Would you spend two hours making a lunch box for your kids, so that the food looks like a picture of Barack Obama, Michael Jackson or Harrison Ford? No? Well in Japan the way food looks is almost as important as it how it tastes. And keeping up appearances matters. You can’t just send your kids off to school with a few sandwiches in some cling film. Japanese mothers create artistic looking combinations of rice, fish, seaweed and vegetables that look like true works of art.
Some of the lunches look like a piano or the control console for a video game. Some look like Hello Kitty, or Totoro, a Japanese cartoon character. Some look like people. Tomomi Maruo runs classes in her apartment where she teaches other mothers to make lunchboxes. The lunch boxes with faces take two hours.

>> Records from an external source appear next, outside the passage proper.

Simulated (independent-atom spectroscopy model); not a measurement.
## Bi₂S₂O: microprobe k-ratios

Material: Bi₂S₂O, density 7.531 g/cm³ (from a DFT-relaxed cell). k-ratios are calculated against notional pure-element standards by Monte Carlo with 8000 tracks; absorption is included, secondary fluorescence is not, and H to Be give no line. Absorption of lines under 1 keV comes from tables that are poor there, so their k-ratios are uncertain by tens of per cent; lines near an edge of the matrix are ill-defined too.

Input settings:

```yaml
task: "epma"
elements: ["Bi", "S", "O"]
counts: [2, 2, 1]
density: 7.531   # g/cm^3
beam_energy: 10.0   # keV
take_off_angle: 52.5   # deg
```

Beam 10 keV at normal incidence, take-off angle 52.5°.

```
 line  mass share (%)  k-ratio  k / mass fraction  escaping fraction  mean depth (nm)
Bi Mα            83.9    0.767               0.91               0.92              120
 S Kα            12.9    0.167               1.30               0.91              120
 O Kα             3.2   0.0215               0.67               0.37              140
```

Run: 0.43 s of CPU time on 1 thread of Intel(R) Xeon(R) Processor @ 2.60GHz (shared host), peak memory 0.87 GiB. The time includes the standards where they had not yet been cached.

In this BBC story young mother Yayoi Uemura, one of Tomomi’s students confesses that she feels pressured by Japanese culture to come up with something novel to match the other moms. “I feel, oh my gosh, it’s sports day, the expectation is getting high, you have to sit next to other moms. I feel pressured.” And most of the kids featured in the BBC story, the ones eating these lunches, are in kindergarten.
Watching this story, I couldn’t help but feel sympathy for the mothers. As well as going to the office, or working in a shop, or doing ordinary housework, the thought of spending two hours on a kid’s lunch box seems, well, pretty demanding.
I’ve been to Japan three times as a tourist, and had Japanese students board at my house. I was learning the language until the writing part got so time-consuming I couldn’t continue. Japan is a country where part of the culture says you have to fit in. One Japanese saying is “Deru kugi wa utareru.” The nail that sticks out gets hammered down. It means you conform or else.
Watching the BBC story made me stop to think: is there anything that I do that serves no real purpose except to fit in with other people? We’re all social beings. We all try to fit in to some degree with other people, but most of the time we’re not very conscious of it. Sometimes, at family gatherings, we have to hold our tongue for the sake of harmony. But I struggle to come up with anything in Western culture that even remotely resembles what these mothers are doing. Is there anything I’m missing here? Are there things we do just to fit in? What do you think?